Funding for postgraduate study
Some sources of funding for masters and PhD courses require a separate application. Check closing dates and eligibility criteria carefully. In your application focus on the recipient - what do they need to know about you, your interests, your motivation, your experience? In many cases it is also important to consider why they are offering the funding. Is it a scholarship from a foundation aiming to promote international understanding or some other ethos? How will you be an effective ambassador for that? Most commonly you will need to submit an academic CV and personal statement.
See also our information on sources of funding for postgraduate study in the UK, the USA and elsewhere.
Post-doctoral fellowships, including Junior Research Fellowships (JRFs)
Read the job description carefully to understand what is prioritised by the recruiting College or institution(s) beyond furthering your research. If there are additional responsibilities such, as outreach, mentoring, expanding or fostering academic networks, you will need to provide evidence of your interest and experience in these areas, as well as statements about how you would fulfil these roles when in post.
Try to meet current JRF holders to gain further insight into what the role entails on a daily basis and what is expected by senior colleagues.
Show how your research contributes to, extends and/or maximises the impact of other work going on in the University. Then state why the JRF would enable you to further these in specific ways.
Give prominence to your publications (and those in progress):
- use headings in your publications list to draw attention to journal articles (above book chapters), and to distinguish policy papers from expert reviews and public commentaries, or conference proceedings from published papers.
- consider adding an impact factor or HI index metrics to journal publications (even if these are not high for junior stage publications they show an awareness of their importance).
Outline how you intend to participate in knowledge exchange and public engagement within your fellowship. These activities are now recognised as significant components of academic life.
Give prominence to your grant-writing experience and partnerships or work with people or organisations outside the university.

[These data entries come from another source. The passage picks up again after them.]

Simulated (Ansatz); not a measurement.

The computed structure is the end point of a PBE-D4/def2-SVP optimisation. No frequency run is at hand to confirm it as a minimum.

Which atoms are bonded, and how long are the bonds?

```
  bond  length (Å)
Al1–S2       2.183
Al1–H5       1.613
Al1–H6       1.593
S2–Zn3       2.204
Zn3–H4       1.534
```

Look at Vitae's Research Developer Framework to identify any other academic-related competencies that you could demonstrate in your application (particularly project-management, leadership, developing innovative partnerships/strategic thinking).
Make an appointment to have your application reviewed by a Careers Adviser using your CareerConnect account or by phoning reception 01865 274646.
Applications for research funding will have varying requirements according to the funder and scheme in question. Oxford University Research Services works in partnership with academic divisions, departments, University Administration and Services (UAS) and Oxford University Innovation to support Oxford’s research community in many ways.
These include understanding grant eligibility and writing competitive application, how to engage strategically with non-academic partners (including intellectual property agreements), and defining Knowledge Exchange or Impact targets to benefit both the project and your career.
Research Services run regular training sessions on how to apply for funding. Their staff are equally willing to advise individuals on which schemes to apply for and how to prepare a solid funding application. Use the searchable Oxford University research support staff list to identify the right person to talk to about research funding. Research Services also offer twice-yearly seminars on writing funding applications.
- Research Professional is an online database of funding opportunities that you can tailor to your subject areas. It is a subscription resource so you need to be on a university-networked computer to set up an account.
- UK Research and Innovation, the new national body which brings together the seven Research Councils, Innovate UK and Research England, is another good place to look for information about current research funding opportunities.
- The European Research Council also has a broad range of grants available to researchers whose projects will be undertaken in an EU member state or associated country.
- Early Career Fellowships for scientists (plus, increasingly, other disciplines) are helpfully summarised by Research Services Fellowships, including a table for download containing key information and upcoming deadline dates.
- Funding Insight articles are of particular relevance to early career researchers, with advice on applying for funding and interviews with funders and researchers.
- Daily Info often carries advertisements offering editorial support for documents. Check out, however, the University policy on the extent to which academic writing can be edited by others prior to submission before using extensively.